The little boat comes home

We are pleased to provide this update from club member Brian Poole on his recent Barchetta purchase as detailed in his previous article.

So I have bought a Barchetta in Warsaw and plan to drive it back to my home in North Staffordshire, a 1200 mile journey. I’ll be honest, after driving it around Warsaw city centre for two weeks and a couple of trips out into the countryside, I was not happy with how it was behaving, I felt a niggling doubt (an understatement) about driving it home. The issue was that the hotter the engine ran the lumpier and less responsive the engine became. In Warsaw I live in a city centre flat, so no garage and no tools. I thought that it was a coolant issue as the temperature gauge was always on a high mark. I borrowed my son’s garage together with the few tools that he had. I flushed out the radiator then changed the thermostat and sender unit, but there was absolutely no improvement to the running of the car.

I needed mechanical help from the Warsaw area; fortunately I could call upon the assistance of good contacts through the Polish Barchetta and Coupé owners groups and my friends in the Warsaw Lambretta club. Individual mechanics and garages were recommended and I was put in touch with a couple of old school mechanics who offered to help the next day. One of them took it for a run and pronounced that the lumpy engine issue was nothing to do with the cooling system. Later they telephoned to say that they had found one of the spark plugs ceramic tops was cracked, and, having fitted a new set of plugs the engine was running nicely. They believed that the actual temperature gauge on the instrument cluster was faulty. Problem solved and my two saviours even commented that they would not hesitate to drive to the UK. I was very reassured.

Hanna and I left Warsaw on the Wednesday in the sunshine with a five hour run across the Polish countryside to where we had a hotel booked on the border for the night. The Polish countryside does have some amazingly large forests in comparison to our tiny woodlands. The Barchetta cruised really well and any doubts that I had had were quickly evaporating.

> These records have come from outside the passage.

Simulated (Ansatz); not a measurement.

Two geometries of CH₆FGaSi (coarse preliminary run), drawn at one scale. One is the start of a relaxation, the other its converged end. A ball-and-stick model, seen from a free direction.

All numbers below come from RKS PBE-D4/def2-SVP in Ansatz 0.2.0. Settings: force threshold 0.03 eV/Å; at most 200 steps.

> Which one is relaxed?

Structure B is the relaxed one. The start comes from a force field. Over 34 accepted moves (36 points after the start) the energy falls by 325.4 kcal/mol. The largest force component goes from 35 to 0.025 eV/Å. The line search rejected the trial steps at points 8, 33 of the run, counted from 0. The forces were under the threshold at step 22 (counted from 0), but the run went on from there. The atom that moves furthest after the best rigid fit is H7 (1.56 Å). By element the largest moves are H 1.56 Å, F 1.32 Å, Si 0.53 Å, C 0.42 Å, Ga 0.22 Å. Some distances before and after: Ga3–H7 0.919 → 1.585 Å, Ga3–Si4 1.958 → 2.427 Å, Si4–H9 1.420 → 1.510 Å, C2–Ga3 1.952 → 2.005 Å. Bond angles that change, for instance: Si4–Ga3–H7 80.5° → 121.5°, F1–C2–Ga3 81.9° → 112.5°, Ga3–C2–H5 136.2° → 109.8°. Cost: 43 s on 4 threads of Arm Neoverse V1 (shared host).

On Thursday our target was to reach Venlo in Holland and stay there for the night. The weather started nicely but deteriorated into torrential rain as the day went by. Then we suffered our only mechanical issue of the trip; the passenger windscreen wiper stopped working. Journey-wise we did have a two hour stop/wait on the German Autobahn before it closed and we were taken off the autobahn completely. We were left lost and very tired. So somewhere north of Dortmund, and having given up hope of reaching Venlo, we tried to find a hotel for the night close to the main roads. The first two hotels we found were closed; they were being used as migrant accommodation. A security guard did find us a third hotel where only one wing of the hotel was being used for migrants. Seemingly it is not just the UK that has accommodation issues with migrants

Friday morning found us back on the autobahns with a direct drive to Dunkirk, but with some refuelling problems in France. Thankfully the French don’t like buying E5, 98 octane petrol and only the first service station was completely out of fuel. We caught the 4pm ferry and then endured an evening drive up the UK motorway network in the rain. The rear screen was far from ideal. Blinding lights made it difficult to judge distances and speeds of following cars and was a distinct driving hindrance.

In conclusion would I personally buy another car and do it again? I’ve done the bus, train, motorbike, and furniture van continental trips in my younger days, BUT NO! At seventy three years of age I’ll stick to flying and hiring a car while on holiday. Please don’t tell Hanna if we meet on one of the Barchetta runs, but my days of adventure are not stopping just not as epic!